More Types of Business Women

There's also the space that Kim Kardashian, Kimora Lee Simmons, and Rachel Zoe inhabit: Celeb Fashionista Moguls. Of course, they tend to have reality shows made about them where they are turned into caricatures of themselves, but they're still fabulous, sometimes witty, and obviously entertaining.

Another one is the Female Small Business Owner, who we've seen frequently in Rom Coms. The women of Rom Cons tend to own or operate businesses that cater to women or provide a stereotypically feminine service. For example, Kristen Wiig's character in Bridesmaids owned a bakery that was forced to close. There are also the comedies starring Black actresses where a woman-owned hair salon features prominently.

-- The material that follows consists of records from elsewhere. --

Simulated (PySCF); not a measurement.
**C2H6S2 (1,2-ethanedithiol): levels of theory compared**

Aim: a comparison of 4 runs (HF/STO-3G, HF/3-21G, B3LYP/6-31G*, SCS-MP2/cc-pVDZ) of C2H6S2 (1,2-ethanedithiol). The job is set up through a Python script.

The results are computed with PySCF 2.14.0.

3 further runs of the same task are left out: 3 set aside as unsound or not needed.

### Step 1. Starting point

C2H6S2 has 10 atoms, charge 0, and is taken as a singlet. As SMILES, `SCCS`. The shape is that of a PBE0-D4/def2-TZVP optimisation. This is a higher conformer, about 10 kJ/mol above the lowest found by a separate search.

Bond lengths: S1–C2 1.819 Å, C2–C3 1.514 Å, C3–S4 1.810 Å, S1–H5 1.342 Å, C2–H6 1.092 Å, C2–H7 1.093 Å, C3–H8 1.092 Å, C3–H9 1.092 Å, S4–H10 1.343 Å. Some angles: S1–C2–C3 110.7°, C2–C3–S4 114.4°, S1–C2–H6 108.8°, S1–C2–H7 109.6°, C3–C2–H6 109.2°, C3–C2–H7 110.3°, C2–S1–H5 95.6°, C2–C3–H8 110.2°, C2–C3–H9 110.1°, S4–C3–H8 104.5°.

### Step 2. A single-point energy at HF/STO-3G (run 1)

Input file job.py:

P.S. Glad you mentioned Issa Rae. She rocks!

Oh, wow, those are great.

Yeah, the Celeb Fashionista would also be a good category for someone like Tyra Banks.
And the small biz owner is totally an archetype! Yeah, Queen Latifah came to mind as a hair salon owner in Beauty Shop, and there was also Meg Ryan in You've Got Mail.

That small business archetype

That small business archetype isn't just present in rom coms: Maggie Gyllenhaal from Stranger Than Fiction, Catherine Keener from The 40 Year Old Virgin, and even Tiana from the Princess and the Frog. And notice the *kind* of small businesses these women usually own-- restaurants, salons, muffin shops...

Lorelai Gilmore of Gilmore

Lorelai Gilmore of Gilmore Girls got a business degree and ran, then owned, her own inn.

cupcake trope

To me the woman with a cupcake bakery - trope is the female equivalent of the male hand-made furniture designer/carpenter. Mostly to attribute creative, caring and sensitive qualities to the character. I.e. the job as a way of describing their character, rather than being a real part of the plot and different than for example Ronnie Chase from Veronica's Closet who owned her own business, or Murphy Brown.

That's true

I'd never thought of that before, but this particular trope does reinforce the idea that women can be nurturing/do womanly things while also being all responsible and making money and what not.

"accidental" success

I think about the "accidental" successes. There's a woman who is just doing something for fun, and all of a sudden, she's famous and monetized. I'm thinking of mostly bloggers here. For example The Pioneer Woman, who was blogging about her life/food/ranch/family and now has a tiny empire.